The piece, written by Pulitzer winner Charles Duhigg, delves into Levandowsi’s meteoric rise at the search engine behemoth, where he famously pioneered “Project Chauffeur,” Google’s then-top-secret self-driving car program.

The project put Google on the fast track for developing the new-age technology and was eventually spun out into its own company, Waymo, where Levandowski played a prominent role before abruptly leaving in 2016. When Waymo competitor Uber purchased a Levandowski-owned startup dedicated to autonomous car tech mere weeks later, Google accused their former star engineer of concocting the new company as a front to peddle trade secrets to the rideshare giant.

What resulted was a massively-watched trial—with a surprisingly quick and relatively tiny settlement—which put some of Levandowski’s more questionable business decisions on public display. But, ensconced in the then-still-friendly walls of the Google compound, the engineer extraordinaire was purportedly up to behavior equally as morally dubious—and much more outwardly dangerous.

According to Duhigg’s report, Levandowski was well-known, and often promoted, at Google for taking risks, many of which involved working around or flat-out ignoring the company’s bureaucratic structure. That included one move he made in 2011, while technically out on paternity leave, when he apparently modified the software on some experimental self-driving vehicles, allowing the cars to range outside of the otherwise strictly geofenced zones where Google was testing them.

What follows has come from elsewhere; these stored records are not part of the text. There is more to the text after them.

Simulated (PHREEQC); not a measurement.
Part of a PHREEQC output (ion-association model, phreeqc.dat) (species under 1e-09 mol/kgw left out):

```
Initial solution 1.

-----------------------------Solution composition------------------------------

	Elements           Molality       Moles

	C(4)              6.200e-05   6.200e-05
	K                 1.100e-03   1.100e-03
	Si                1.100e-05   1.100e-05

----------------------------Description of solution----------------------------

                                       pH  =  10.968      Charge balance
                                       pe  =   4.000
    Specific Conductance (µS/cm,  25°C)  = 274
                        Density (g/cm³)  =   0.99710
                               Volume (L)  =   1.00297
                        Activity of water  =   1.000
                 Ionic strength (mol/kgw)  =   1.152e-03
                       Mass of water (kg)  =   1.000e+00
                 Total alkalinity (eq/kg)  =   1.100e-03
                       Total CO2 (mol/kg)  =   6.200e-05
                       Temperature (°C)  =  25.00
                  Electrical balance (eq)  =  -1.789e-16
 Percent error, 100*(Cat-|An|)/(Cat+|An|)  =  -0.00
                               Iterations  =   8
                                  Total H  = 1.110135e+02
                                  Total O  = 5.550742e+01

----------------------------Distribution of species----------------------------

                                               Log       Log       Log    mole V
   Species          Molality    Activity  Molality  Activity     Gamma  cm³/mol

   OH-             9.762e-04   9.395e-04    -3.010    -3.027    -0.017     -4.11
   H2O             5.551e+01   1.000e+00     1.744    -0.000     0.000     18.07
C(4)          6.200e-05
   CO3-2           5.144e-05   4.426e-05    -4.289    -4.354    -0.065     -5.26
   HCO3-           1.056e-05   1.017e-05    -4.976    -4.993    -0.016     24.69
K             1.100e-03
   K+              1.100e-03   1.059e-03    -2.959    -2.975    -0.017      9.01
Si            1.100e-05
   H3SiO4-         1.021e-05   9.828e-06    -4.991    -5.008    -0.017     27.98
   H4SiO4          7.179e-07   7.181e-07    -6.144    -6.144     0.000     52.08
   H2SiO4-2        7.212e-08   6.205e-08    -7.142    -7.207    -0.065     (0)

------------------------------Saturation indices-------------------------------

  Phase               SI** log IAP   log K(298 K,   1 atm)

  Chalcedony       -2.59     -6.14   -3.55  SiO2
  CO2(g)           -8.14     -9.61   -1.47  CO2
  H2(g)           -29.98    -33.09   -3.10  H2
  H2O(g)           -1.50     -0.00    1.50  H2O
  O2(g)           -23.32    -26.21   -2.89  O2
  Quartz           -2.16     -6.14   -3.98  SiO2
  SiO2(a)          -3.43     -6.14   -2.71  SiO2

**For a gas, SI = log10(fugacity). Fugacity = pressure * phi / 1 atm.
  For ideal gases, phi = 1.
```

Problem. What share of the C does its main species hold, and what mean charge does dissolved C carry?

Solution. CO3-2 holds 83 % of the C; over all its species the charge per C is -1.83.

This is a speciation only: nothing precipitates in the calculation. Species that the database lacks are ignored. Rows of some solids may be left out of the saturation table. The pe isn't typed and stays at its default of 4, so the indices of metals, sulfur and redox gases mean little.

When confronted by a fellow employee about the unreported tweak, Levandowski responded by insisting the two take a ride together in one of the unleashed vehicles. It would not end well—at least for one unlucky driver on the road that day.

Levandowski was well-known, and often promoted, at Google for taking risks, many of which involved working around or flat-out ignoring the company’s bureaucratic structure.

The self-driving Prius reportedly struggled in its attempt to merge onto a busy California freeway, accidentally boxing in a nearby Camry. Quickly running out of space, the Camry driver merged into the shoulder instead, but soon was forced to jerk back to the left, in an attempt to avoid a guardrail. The sudden moves sent the car spinning across several lanes of the freeway, Duhigg’s report notes.

Meanwhile, Levandowski, now commandeering the autonomous car, also had to maneuver out of harm’s way, with a quick swerve that reportedly caused extensive injuries to his co-worker’s back.

Whether the driver of the Camry was okay isn’t known. Instead of stopping to check on the situation, the two Google employees simply continued traveling right on down the road. They similarly failed to report the incident to the authorities—a move that was passable at the time but is now illegal in the state of California. (A 2014 law requires all roadway episodes involving a self-driving car to be reported to the CA DMV.)

Indeed, upon his return to the office, Levandowski purportedly basked in the glow of the would-be accident, sending out an email to co-workers, titled “Prius vs. Camry,” with dashcam footage of the incident. And he apparently doubled-down on the feel-good takeaway later, calling the event an “invaluable source of data” for the autonomous ride, according to Duhigg’s report.

But close watchers of Silicon Valley should perhaps not be surprised by the incident—or the way it was handled. Tech world residents revel in their image as disruptors, with most, including Levandowski, believing that such extreme actions are the only way to keep the world at large moving forward.

“If it’s your job to advance technology, safety cannot be your number one concern,” Levandowski put it to Duhigg. “If it is, you’ll never do anything. It’s always safer to leave the car in the driveway. You’ll never learn from a real mistake.”